In the posh city of Malibu, Barbie and Ken rollerblade, homes sell for up to $210m – and a billionaire is digging up the beach.
In a lawsuit filed last week, the local resident James Kohlberg alleges that his neighbor, the billionaire businessman and baseball team owner Mark Attanasio, has been using construction equipment to excavate Malibu’s Broad Beach and move sand on to his private property.
“This case is about a private property owner using a public beach as their own personal sandbox,” the suit claims.
Kohlberg, the son of the founder of the global investment firm Kohlberg Kravis Roberts, and Attanasio, who owns the Milwaukee Brewers baseball team, own homes that occupy a stretch of Malibu beach that has long struggled with erosion. In 2011, a local homeowners’ association began organizing a restoration project along Broad Beach, and in 2015 some of the neighborhood’s best known residents – including Dustin Hoffman, Ray Romano and Pierce Brosnan – contributed to a $31m sand replenishment and coastal restoration project.
In March, the lawsuit states, Attanasio obtained permits to repair a damaged section of seawall along the two adjacent properties he owns on Broad Beach – one a developed home, the other an empty lot. But in June, the construction team allegedly began using excavators, parked in the beach’s tidal and intertidal zones, to scoop sand out of the public beach and on to Attanasio’s private property. The 132-page legal document includes more than a dozen photographs of excavators and bulldozers shoveling sand across the shoreline.

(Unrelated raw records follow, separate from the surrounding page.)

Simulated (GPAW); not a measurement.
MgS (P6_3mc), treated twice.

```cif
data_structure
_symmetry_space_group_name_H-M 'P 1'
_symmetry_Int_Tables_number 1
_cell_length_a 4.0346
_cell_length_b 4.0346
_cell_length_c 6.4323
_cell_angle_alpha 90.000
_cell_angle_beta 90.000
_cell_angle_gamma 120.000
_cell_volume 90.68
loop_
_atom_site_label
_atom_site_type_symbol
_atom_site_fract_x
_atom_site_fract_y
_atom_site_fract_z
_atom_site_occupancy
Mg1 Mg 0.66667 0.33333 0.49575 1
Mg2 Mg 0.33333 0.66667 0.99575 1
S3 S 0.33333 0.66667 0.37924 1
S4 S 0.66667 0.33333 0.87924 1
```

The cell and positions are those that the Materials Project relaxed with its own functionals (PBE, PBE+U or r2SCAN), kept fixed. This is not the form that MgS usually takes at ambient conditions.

In a statement to the Guardian, Attanasio’s attorney, Kenneth A Ehrlich, said his company, 2XMD Partners, is in compliance with its permits. He said: “2XMD and its principals have owned property on this beach for decades and have served as stewards for beach restoration and preservation of natural resources.”
He added that it “is in the midst of a fully-permitted emergency repair of the property to protect it from ocean forces”.
The Guardian contacted attorneys for Kohlberg for comment but did not receive a response before publication.
Although Kohlberg’s attorney approached the California Coastal Commission in July to report the project, no action was taken to require Attanasio cease construction, the lawsuit claims. It adds that the construction equipment leaked gasoline onto the beach and ocean, and restricted access to the public area. All beaches are public in California.
The lawsuit accuses Attanasio of public nuisance, private nuisance and violation of the California Coastal Act – a 1976 state law that governs the development, preservation and public access of California’s coastline. And Kohlberg has asked the court to see that construction is immediately halted, the sand is replaced, and fines are issued.
California’s coastline has faced rapid erosion as a result of the climate crisis. This year alone saw a section of the state’s historic Highway 1 collapse following heavy rains in April, and in May, owners of multimillion dollar homes in San Clemente and Dana Point watched and waited as landslides threatened to plunge their beachside homes into the ocean.
According to a 2023 study, between 25% and 70% of California beaches could be washed away by the end of the century.
A case management conference is currently scheduled for February at Los Angeles county superior court in Beverly Hills, a similarly genteel – if less scenic – location for these billionaires to continue battling it out.